One of the wonderful things about this visit has been the chance to taste many traditional Ethiopian dishes.   During the season just before Ethiopian Orthodox Christmas many people fast (refraining from eating meat and dairy) which means that there are wonderful vegetarian dishes to try.  Our lunch at a delicious local restaurant included chick peas, lentils, green beans, chopped greens, and ingera, the local flat bread, made of teff, a local grain.

I was amazed at the complex flavors and textures that could be coaxed out of a variety of preparations of lentil and other legumes.  It is hard to understand why this is called fasting, unless you know that Ethiopians love meat, and one traditional favorite is raw beef.

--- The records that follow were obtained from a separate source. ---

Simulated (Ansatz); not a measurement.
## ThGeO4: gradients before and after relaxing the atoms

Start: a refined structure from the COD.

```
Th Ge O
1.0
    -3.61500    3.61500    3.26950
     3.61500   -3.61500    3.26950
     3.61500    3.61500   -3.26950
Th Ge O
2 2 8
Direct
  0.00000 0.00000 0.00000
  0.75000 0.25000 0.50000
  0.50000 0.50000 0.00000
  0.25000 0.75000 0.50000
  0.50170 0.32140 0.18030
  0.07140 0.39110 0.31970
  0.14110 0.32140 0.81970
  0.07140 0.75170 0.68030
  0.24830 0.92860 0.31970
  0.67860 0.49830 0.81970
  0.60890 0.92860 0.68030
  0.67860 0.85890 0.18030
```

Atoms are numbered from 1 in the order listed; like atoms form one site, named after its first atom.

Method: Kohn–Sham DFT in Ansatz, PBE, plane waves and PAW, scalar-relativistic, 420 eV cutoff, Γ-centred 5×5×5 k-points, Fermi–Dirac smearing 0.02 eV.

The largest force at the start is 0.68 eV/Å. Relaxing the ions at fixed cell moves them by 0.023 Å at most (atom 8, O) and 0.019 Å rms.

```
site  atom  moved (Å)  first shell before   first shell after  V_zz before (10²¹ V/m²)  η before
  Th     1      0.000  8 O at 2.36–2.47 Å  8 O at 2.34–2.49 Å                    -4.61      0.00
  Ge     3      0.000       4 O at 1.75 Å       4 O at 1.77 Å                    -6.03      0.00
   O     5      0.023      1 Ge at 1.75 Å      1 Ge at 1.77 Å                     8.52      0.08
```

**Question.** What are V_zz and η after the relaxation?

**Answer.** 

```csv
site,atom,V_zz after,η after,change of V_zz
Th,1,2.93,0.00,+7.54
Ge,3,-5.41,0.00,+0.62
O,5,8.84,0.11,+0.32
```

Coming from our Thanksgiving feast last Thursday, to this plentiful traditional meal soon after, I can’t help but think about the close proximity of abundance and want in our world.  While I thought about the hunger and bouts of famine experienced in Ethiopia when I was at my family table, I think about it in a different way, here, at this table.  Closer to the hunger, but also and paradoxically further away,  I am responding no better because of the closeness.

There are so many ways to think about and understand food scarcity in our world:  issues of basic justice,  issues related to land use, technological challenges related to efficient cultivation and storage of food, the challenges of food distrubution,  and the need for food policy and collective action that recognizes that everyone has a right to share in our world’s abundance.

Do I give money to the women and children who tug at my sleeve, tap on the window of our taxi,  putting their hands to their mouths, showing me their hunger?  Does it encourage a behavior that demeans them further, or does it meet a basic need in the absence of any kind of safety net? I don’t know the answer and my responses reflect my confusion.  Donate to an NGO that might help them, support a local student who is working on agricultural development, look at them, look away, pray, have a second helping because it tastes so good.  There is no way to order these actions in a way that hides the double truths of my life.

But I do know one true thing that must be said:  If these same people were able to live their traditions in a healthy and whole way,  and I was the same wandering traveller that I am here now,  they would be offering me a place at their table.  They would smile at me and feed me first, using the same hand gesture to show me how to eat from this world’s common plate.